Car kilometre growth has slowed significantly since 2004.
In fact, on a per capita basis car use peaked in 2004 and then declined until 2014, with a little growth since. Here’s the Australian trend (in grey) as well as city level estimates to 2015 (from BITRE Information Sheet 74):
Technical note: “Australia” lines in these charts represent data points for the entire country (including areas outside capital cities).
Darwin has the lowest average which might reflect the small size of the city. The blip in 1975 is related to a significant population exodus after Cyclone Tracey caused significant destruction in late 2014 (the vehicle km estimate might be on the high side).
Canberra, the most car dependent capital city, has had the highest average car kilometres per person (but it might also reflect kilometres driven by people from across the NSW border in Queanbeyan).

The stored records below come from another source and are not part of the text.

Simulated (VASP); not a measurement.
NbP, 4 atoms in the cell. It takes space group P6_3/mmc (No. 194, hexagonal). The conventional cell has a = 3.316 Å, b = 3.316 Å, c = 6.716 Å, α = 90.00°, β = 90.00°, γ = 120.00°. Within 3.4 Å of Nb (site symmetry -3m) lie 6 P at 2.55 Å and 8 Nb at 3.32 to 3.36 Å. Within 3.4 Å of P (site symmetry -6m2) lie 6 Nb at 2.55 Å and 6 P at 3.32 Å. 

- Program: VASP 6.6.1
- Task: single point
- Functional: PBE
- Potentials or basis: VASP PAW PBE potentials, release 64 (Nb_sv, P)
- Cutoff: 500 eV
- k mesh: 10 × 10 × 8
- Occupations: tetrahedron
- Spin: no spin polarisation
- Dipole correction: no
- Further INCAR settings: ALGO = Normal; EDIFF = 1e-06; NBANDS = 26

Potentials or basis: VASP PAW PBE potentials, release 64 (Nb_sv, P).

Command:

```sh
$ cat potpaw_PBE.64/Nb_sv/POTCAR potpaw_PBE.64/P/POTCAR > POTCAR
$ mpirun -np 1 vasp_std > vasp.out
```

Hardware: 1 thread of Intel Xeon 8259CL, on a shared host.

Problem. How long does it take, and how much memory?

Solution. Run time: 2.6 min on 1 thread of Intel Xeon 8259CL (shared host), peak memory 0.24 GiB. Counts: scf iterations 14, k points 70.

The Australia-wide average is higher than most cities, with areas outside capital cities probably involving longer average car journeys and certainly a higher car mode share.
Passenger kilometres travelled
It’s also possible to look at car passenger kilometres per capita, which takes into account car occupancy – and also includes more recent estimates up until 2017:
While car passenger kilometres per capita also peaked in 2004, they have increased slightly in recent years in Perth, Adelaide, Brisbane, and Sydney.
BITRE also produce estimates of passenger kilometres for other modes (data available up to 2017 at the time of writing).
Rail use is highest in Sydney followed by Melbourne. You can see two big jumps in Perth following the opening of the Joondalup line in 1992 and the Mandurah line in 2007.
(note: this includes both public and private bus travel)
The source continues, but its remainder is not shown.